The rate at which air temperature decreases with height in the troposphere is called the ‘lapse rate’.
The average sea-level temperature is 15°C, the average tropopause temperature -59°C, and the average
height of the troposphere 11 km, so the ‘standard’ lapse rate is about 6.7°C km-1. The actual lapse
rate, called the ‘environmental’ lapse rate, varies from the standard according to local conditions,
and if air is cooling (or warming) adiabatically its rate of temperature change depends on the amount
of moisture it contains. For dry air, the dry adiabatic lapse rate is 10°C km-1, but if the cooling
triggers the condensation of water vapour the cooling air will be warmed by the latent heat of
condensation, so the saturated adiabatic lapse rate is lower than the dry adiabatic lapse rate. Its value
varies with the amount of condensation, but averages about 6°C km-1.

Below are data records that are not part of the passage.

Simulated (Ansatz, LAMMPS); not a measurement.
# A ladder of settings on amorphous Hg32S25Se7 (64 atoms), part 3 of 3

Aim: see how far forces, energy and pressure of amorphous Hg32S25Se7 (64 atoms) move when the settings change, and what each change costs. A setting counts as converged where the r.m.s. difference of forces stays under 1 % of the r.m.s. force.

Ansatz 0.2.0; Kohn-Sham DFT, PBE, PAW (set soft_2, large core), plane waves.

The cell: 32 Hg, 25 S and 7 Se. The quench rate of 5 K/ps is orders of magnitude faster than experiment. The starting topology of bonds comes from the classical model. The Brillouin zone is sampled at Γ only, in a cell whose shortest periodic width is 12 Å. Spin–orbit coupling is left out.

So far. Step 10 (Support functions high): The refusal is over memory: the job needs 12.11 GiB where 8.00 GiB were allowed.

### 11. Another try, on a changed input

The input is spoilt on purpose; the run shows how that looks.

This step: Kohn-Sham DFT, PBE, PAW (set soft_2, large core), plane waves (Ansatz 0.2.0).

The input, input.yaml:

Adiabatic cooling and warming
When air rises it expands, because there is less weight of air above it in the
column reaching to the top of the atmosphere and, therefore, atmospheric
pressure decreases with increasing altitude. As a gas expands, its molecules
move further apart. In doing so they expend energy and, since the molecules
have less energy, the temperature of the expanded air decreases.
It follows that a rising ‘parcel’ of air will cool without exchanging energy with
the surrounding air. This is ‘adiabatic’ cooling (from the Greek adiabatos,
‘impassable’).
A descending ‘parcel’ of air warms by the same adiabatic process. As it enters
a region of higher pressure it is compressed and gains energy, which heats it.
Water vapour is a gas and the amount of it in a particular body of air is expressed as the ‘humidity’
of the air. Humidity can be measured in several ways. Absolute humidity is the mass of water vapour
in a given volume of air, and specific humidity is the mass of water vapour in a given mass of air
(including the water vapour). Relative humidity, which is the measure most widely used, is the
proportion of water vapour in relation to the amount required to saturate the air, and is given as a
percentage. Warm air will hold more water vapour than cool air, so relative humidity varies with
temperature as well as actual water-vapour content. The converse of this is that if air is cooled, a
temperature will be reached at which its water vapour condenses. This is the ‘dewpoint’ temperature.
When water changes phase, between solid and liquid, liquid and gas, or directly (by sublimation)
between solid and gas, energy is either absorbed or released, as latent heat. Latent heat warms or
cools the surrounding air. It is why the air feels warmer when snow starts to fall and cooler when ice
thaws, and it also governs the dynamics of storm clouds, hurricanes, and tornadoes. The amount of
heat is considerable. When 1 gram of water evaporates, 2500 joules of energy is absorbed and the
same amount is released when water vapour condenses; the change between liquid and solid requires
the absorption or release of 334.7 J of energy; and sublimation between solid and vapour requires the
absorption or release of the sum of these, 2834.7 J for every gram.